After Amazon had decided to give authors and publishers the ability to disable the text-to-speech function on any or all of their e-books available for the Kindle 2 (see “The Kindle Controversy: No Right to be a Reader?“), public protests were mostly directed at the US Authors Guild, which had demanded these changes. A “Reading Rights Coalition“, which represents people who cannot read print, even protested outside the Authors Guild headquarters in New York City at 31 East 32nd Street on April 7.

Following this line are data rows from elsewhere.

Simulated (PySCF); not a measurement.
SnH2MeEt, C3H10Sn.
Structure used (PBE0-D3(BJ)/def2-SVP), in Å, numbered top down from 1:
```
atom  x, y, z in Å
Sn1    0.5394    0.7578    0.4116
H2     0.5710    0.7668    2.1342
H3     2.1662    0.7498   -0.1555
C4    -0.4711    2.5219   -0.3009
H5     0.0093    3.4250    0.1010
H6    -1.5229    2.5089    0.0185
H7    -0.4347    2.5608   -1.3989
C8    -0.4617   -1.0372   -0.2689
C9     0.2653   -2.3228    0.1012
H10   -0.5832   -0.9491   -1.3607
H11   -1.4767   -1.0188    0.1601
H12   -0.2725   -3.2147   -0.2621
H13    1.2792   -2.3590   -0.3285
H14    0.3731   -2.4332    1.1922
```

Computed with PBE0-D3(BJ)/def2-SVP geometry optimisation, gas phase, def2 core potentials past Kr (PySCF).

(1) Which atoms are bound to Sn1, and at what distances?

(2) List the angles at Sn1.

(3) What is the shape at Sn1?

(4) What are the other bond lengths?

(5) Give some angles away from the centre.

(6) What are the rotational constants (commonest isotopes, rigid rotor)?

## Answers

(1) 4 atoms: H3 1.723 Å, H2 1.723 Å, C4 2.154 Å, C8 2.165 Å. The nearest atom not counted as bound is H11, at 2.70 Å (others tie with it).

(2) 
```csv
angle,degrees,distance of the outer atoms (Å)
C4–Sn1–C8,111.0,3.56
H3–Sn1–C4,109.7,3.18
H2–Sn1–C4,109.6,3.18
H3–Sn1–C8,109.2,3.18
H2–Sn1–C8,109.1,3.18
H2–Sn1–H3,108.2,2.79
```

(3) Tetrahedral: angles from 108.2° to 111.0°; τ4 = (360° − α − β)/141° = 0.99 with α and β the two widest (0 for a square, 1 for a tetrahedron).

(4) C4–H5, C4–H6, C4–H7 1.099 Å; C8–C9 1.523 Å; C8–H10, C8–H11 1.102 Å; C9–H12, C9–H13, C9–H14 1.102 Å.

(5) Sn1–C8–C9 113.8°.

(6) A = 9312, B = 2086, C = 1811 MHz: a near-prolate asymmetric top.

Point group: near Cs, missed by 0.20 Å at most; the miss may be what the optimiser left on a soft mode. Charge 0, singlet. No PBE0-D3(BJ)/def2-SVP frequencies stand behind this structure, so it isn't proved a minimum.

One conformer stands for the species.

Yesterday, Richard M. Stallman, the founder and president of the Free Software Foundation, critized these protests on the public Access-to-Knowledge (A2K) mailing list as being “directed at the wrong target”. He would rather see Amazon in the focus of critique:
The protestors rightly condemn the Authors Guild for demanding the removal of the screen reader feature, but the way they are doing it makes Amazon look like a victim. Actually it is the main perpetrator.
The reason that Amazon can turn off the screen reader capability is that the machines use non-free software, controlled by Amazon rather than by the user. If Amazon can turn this off retroactively (does anyone know for certain if they did?), it implies the product has a dangerous back door.
In addition, the Amazon Swindle is designed with Digital Restrictions Management to stop people from sharing. It is a nasty product with an evil goal.
While being less bluntly, Web 2.0 pioneer Tim O’Reilly took up a similar stance on the issue in a Forbes article in February, thereby predicting Kindle’s failure within the following two to three years:
Unless Amazon embraces open e-book standards like epub, which allow readers to read books on a variety of devices, the Kindle will be gone within two or three years.
O’Reilly presents successful experiments with open ebooks of his own publishing house and compares Amazon’s restrictive DRM strategy to failed attempts of AOL or Microsoft to control the World Wide Web:
Open allows experimentation. Open encourages competition. Open wins. Amazon needs to get with the program. Or, like AOL and MSN, Amazon will wind up another online pioneer who ends up a belated guest at the party it planned to host.
Speaking with Albert O. Hirschman, O’Reilly – the entrepreneur – suggests “Exit” and hopes market forces will clear the way for open ebooks, while Stallman – the political software activist – relies on the “Voice” of public protests. I am not so sure, which of the two strategies is more promising in this case. As the recent complete abandonment of DRM in the music industry has shown, wide adoption of an (relatively) open format such as MP3 together with compatible and user-friendly hardware devices such as the iPod makes DRM very difficult to uphold. In the market for ebooks, however, the situation is different: while the Kindle somehow represents the “iPod of ebook readers”, it is not compatible with open ebook formats. The longer it takes for developing comparable readers that function in both worlds, the larger the installed base of Kindle users could grow. In this context, protests that put pressure on Amazon to at least support open ebook standards in addition to its own DRM could be decisive and, thus, demonstrate that “Exit” and “Voice” may sometimes be mutually dependent.